But they were lucky.
Being in ‘the music industry’ meant that they were more likely to find someone who was great at mixing up the decks than many of us. And it was true. Their DJ was one of the best DJ’s I’ve ever heard at a wedding. So. Much. Fun. I danced so much I fell down many, many times. A couple of times I wasn’t even on the dancefloor.
Someone like a ‘DJ Deluxe’ is obviously is a professional, bringing all their own equipment and actually reads the crowd and mixes the music live to suit the mood.
I got a couple of quotes for this breed of DJ.
They were upwards of $2000.
I didn’t go any further.
The ‘MC Deejay’ – $$
(I had to change my original name for this category as it turned out to be an actual DJ’s name)
He’s the music man that has his own get up including the smoke machine and puts phrases like ‘I’ll put on a Good Time for the dynamic couple I know you are’ on his business card (because a ‘good time’ isn’t the same as a Good Time).
He’s also the DJ that congratulates you on choosing him and outside wedding receptions, you can find him schmoozing at the nearest bridal expo.
The Deejay, whose working name usually has the word ‘sensation’, ‘rhythm’ or a gloriously misspelt kooky titles like Phat Choones, also likes to be The Ringmaster, the Centre of Attention, the MC. He’ll usually throws in the MC-ing ‘service’ for no charge. Which just means he’s gagging to do it.
His assistant, if he has one, is usually his wife, long supporting his frustrations of not having his own show on Smooth Soundz FM.
He also knows way too much about Britney Spears for his age.
The thing that worries me about The Deejay is that, unless you see him perform at another wedding or similar event, you’re never completely sure what you’re going to get. This, friend, is the risk you run.
Exactly what level of cowboy are you going to get? Nothing quite like your own wedding to find out if they’re a loose cannon or not, amirite?
In my experience, they usually have the kind of schtick that’s best left to your Uncle Wal….
‘DJ No Frills’ – $
I kind of like this guy. My friend had him at her wedding. He was an older man, one you would refer to as a ‘gent’.
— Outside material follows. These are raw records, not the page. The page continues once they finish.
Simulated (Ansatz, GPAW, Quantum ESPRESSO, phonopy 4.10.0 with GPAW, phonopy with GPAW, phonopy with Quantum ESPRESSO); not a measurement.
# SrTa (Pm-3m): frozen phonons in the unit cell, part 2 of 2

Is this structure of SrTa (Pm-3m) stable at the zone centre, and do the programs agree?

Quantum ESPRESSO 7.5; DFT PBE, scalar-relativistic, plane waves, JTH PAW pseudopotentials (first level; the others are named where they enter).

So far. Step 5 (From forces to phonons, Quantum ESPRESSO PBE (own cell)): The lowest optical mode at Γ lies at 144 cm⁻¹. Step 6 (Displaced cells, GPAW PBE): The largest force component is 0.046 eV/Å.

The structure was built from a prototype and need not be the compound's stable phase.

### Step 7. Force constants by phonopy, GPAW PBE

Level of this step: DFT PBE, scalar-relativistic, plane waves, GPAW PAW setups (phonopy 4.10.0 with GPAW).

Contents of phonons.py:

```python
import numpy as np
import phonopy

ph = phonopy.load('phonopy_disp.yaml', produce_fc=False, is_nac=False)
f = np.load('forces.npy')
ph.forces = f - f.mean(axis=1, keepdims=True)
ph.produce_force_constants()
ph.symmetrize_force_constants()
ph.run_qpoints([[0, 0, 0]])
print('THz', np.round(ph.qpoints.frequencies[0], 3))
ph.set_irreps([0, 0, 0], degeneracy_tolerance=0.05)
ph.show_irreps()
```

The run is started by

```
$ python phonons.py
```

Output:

He brings the bare minimum. A trestle table, a tablecloth, two CD players and speakers. He wears black pants, white shirt, black vest and a bowtie.
He is in direct competition with The Deejay. But DJ No Frills has a point of difference, he just gets on with it with such little fuss. And hair mousse.
The one at my friend’s wedding did not speak to the crowd in any way. When he did speak, it was to gently shoo me away from my persistent Lady Gaga requests with the perfect feedback sandwich of ‘we have some other requests to get through first, but I haven’t forgotten you’.
He did not do any MC duties, and kept the ‘Do Not Play’ list which protected us from an aural beating from ABBA and novelty tracks like the Grease Megamix and anything from Jivebunny. I was however disappointed that Shuddup A Ya Face didn’t get a guernsey.
Brides and grooms luckily have another option that is cost-effective.
Wedding DJ’s obviously hate this and, like scaring a first-time pregnant mum with nothing but birthing horror stories, will infer that having an iPod shuffling in the background will ruin your entire wedding and will coyly say ‘you don’t want that now, do you?’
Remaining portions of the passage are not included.